File spoon-archives/technology.archive/technology_1995/technology_Apr.95, message 2


Date: Sat, 1 Apr 1995 11:37:47 -0500
From: Brad4d6-AT-aol.com
Subject: Re: A quiver of insults


I am here responding to the Fri 31 Mar 1995 21:17 EDT posting by (may I make
an assumption?) my kindred soul (at least we've been lumped together by
another respondent) Alan Sondheim.

>>Technology seems very involved with response.

This is a very important point.  Everything we do is a testing and probing
into <the thing-in-itself>, about which we learn, not "directly", but by
<its> *response* to our inquiry.  I open my eyes and see the same alarm clock
as was there beside my bed when I went to sleep last night (<--That
hypothesis, embedded in perception, is my probe into <what is>).  BANG!
 Oops! (presuming I'm still around to have an opinion...) Looks like the
True-Path loonies from Japan or the Jihad-ers or somebody replaced it with
something which *looked* like my alarm clock but was really a bomb....

But to be more "serious": Every time a carpenter aims his hammer at a nail,
he's testing out the hammer-nature of the "hammer", the nail-nature of the
"nail", etc.  It's a kind of quasi-conversation, in which the nail *responds*
to the hammering, etc.  This sends me off on the tangent of arguing, contra
Heidegger, that modern man's "technological" way of being in the world is not
really intrinsic to living with advanced technology  One *can* adopt an *open
to otherness* approach to technological activity (albeit capitalism does not
in the least facilitate this!!!!!): For instance, a person approaching a
computer program can (1) interrogate it as to its place in shaping persons'
form of life (Mcluhan's notion that the message of any medium is the changes
it induces in the pace, pattern and scale of human affairs ("Understanding
Media", p. 24)), and/or (2) let the program suggest tests which might be
undertaken to explore its behavior, not from the standpoint of propping up
business plans in which it may happen to be enmeshed, but from the standpoint
of disinterested understanding (Heidegger's "letting be"?).

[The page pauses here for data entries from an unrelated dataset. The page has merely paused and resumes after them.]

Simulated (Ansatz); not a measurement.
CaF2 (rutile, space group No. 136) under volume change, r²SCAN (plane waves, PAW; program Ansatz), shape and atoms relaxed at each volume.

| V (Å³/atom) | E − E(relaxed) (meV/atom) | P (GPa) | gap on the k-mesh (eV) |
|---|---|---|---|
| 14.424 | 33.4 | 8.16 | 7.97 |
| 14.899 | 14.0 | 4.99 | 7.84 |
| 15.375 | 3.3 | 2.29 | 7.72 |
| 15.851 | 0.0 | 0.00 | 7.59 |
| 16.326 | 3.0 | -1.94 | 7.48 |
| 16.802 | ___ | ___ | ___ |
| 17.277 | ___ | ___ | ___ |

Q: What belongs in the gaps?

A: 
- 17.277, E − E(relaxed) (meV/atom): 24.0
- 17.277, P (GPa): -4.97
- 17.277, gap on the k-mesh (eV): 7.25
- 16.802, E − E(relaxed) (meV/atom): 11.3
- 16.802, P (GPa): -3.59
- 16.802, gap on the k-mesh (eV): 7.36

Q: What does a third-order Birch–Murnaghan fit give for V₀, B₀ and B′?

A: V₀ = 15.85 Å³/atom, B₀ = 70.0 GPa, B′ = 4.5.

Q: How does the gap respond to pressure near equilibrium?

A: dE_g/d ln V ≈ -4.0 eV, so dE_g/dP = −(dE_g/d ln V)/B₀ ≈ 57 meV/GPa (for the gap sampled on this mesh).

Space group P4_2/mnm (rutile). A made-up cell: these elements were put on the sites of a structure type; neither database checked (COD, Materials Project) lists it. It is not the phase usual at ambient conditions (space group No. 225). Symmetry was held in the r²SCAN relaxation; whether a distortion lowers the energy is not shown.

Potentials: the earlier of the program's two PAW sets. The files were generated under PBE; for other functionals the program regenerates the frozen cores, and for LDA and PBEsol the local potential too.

I read the word "insult", and I am motivated to jump up from my chair and
consult my dictionary.  An insult, etymologically, is a *jumping in*.  At the
time I initially *jumped into* this mailing list, there had been *zero*
activity on it for several weeks.  My insalt(sic) was aimed at producing a
response.  It did indeed.  As far as insUlts in the more commonplace usage
are concerned, however, I believe persons should approach each other in
respect, especially, that those in power should approach the power-less with
respect, e.g., a professor approaching a student (and this is not just a
Levinas-ean bit of idealism, for, without the student, the professor would
have to do something else and likely less genteel to earn a living -- so it's
very important that students do not become aware of their power of the purse
over the institutions of higher (or at least inquisitorial) learning to which
they pay their good money to be intimidated by.

Speaking of insults, it does not seem that the person who "knocked" Ellul a
week or so ago (and proposed Deleuze to be much more important) ever
responded to my response to him/her -- or did I miss that posting?